Friday, February 3, 2012

Murder in the mud pools

Colour Scheme, Ngaio Marsh

As I've mentioned before, I discovered Ngaio Marsh a few years ago through the television series.  I was interested enough to look for the books, and I enjoyed the ones I read, primarily the early ones set before World War II.  But I moved on to other books before I read all that I had collected, leaving several on the TBR pile.  Last year I read Scales of Justice, which I thought pretty dull.  I can't say that Colour Scheme is dull, but I'm starting to wonder if I've just lost my taste for Marsh's books.

I had high hopes for this one, just from the setting: New Zealand during the second world war.  I don't think I have ever read a book set in New Zealand, and I know nothing about the home front there (or in Australia) during the war.  The story is set in a shabby little resort built on the thermal baths at Wai-ata-tapu Springs, on the northwest coast.  Colonel and Mrs. Claire run the place with their two grown children, Barbara and Simon, and Mrs. Claire's brother Dr. James Ackrington, retired from his London practice.  Dr. Ackrington believes that a paying guest, Maurice Questing, is a fifth-columnist providing information on Allied shipping.  He writes a letter setting out his suspicions to Chief Inspector Roderick Alleyn, who has come to New Zealand to investigate such activities.  Soon after, other guests arrive at the hotel: the famous stage actor Geoffrey Gaunt, with his secretary Dikon Bell, and Septimus Falls, a gentleman suffering from lumbago.  (It doesn't take much detective skill to figure out who is there under an alias.)

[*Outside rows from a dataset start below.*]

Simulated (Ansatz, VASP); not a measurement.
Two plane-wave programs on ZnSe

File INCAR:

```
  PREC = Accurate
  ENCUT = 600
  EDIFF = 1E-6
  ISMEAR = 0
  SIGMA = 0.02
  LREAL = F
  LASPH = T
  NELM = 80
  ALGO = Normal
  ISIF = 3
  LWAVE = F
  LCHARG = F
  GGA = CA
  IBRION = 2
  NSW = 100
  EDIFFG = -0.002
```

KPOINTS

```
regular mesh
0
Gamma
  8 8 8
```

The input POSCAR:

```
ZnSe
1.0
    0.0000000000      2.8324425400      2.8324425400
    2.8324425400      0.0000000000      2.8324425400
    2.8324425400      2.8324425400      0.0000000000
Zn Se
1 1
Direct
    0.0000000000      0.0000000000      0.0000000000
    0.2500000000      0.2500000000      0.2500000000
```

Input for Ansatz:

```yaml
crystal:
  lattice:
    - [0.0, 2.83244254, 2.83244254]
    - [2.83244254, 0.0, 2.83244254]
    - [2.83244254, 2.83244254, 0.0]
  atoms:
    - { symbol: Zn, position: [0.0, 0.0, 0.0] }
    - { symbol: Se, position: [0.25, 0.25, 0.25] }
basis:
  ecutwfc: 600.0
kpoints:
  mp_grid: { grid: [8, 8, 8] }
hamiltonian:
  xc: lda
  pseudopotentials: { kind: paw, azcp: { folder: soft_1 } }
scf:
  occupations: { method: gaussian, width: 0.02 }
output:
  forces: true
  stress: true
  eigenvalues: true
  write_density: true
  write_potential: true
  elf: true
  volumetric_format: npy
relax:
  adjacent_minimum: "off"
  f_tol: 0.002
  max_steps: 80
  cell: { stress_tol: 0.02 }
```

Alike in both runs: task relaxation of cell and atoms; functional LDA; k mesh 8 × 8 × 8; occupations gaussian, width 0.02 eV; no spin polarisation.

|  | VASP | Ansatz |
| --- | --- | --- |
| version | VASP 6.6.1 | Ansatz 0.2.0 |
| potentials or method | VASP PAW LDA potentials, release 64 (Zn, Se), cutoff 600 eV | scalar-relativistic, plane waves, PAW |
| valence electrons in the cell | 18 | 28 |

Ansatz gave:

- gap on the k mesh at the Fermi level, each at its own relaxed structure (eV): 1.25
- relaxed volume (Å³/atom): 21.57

Maurice Questing has been making enemies.  He has a financial hold over Colonel Claire and drops broad hints about taking over the resort.  He has been making advances to Barbara.  He has upset the Maori living in a nearby village (pa) by trespassing on sacred territory in their reserve and by showing too much interest in Huia, a maid at the resort and the great-granddaughter of the local clan's chief Rua.  He toad-eats Gaunt and tries to use his celebrity to draw attention to the resort.  The resort handyman Bert Smith thinks Questing tried to kill him, and Simon also thinks he is an enemy agent.  So there is no shortage of suspects when Questing goes missing, presumed to have fallen (or been pushed) to a horrible death in one of the boiling mud pools that dot the area.

Marsh takes almost half the book to set the stage, introduce the characters, and draw the lines of conflict, which involve a lot of rather tiresome arguments.  Dr. Ackrington is a bully,  Gaunt is theatrical, the Colonel and his wife are woolly-minded, Simon is abrasive, Bert is surly and drunk, and Questing is vulgar.  The investigation of Questing's disappearance sends them all into over-drive, and it came as a relief to have the case solved and the book finished.

I did find the treatment of the Maori characters interesting.  I know very little about their history and culture, which the New Zealand-born Marsh would have been familiar with.  I was reminded of how Native Americans are portrayed in I Heard the Owl Call My Name: close to nature, wise, wary of outsiders, struggling to maintain their traditions against the encroachments of Anglo culture and especially concerned about the young people of the tribe, who are losing the old ways.

I will probably try the other Marsh books in the TBR stacks at some point, though I'm wondering if I'd just be better off sticking to the older books that I've read and liked.

2 comments:

  1. So not one of the better books in the Alleyn series? I read many of these one I was younger and I remember my favorite being 'Final Curtain'. I can't recall why though...:)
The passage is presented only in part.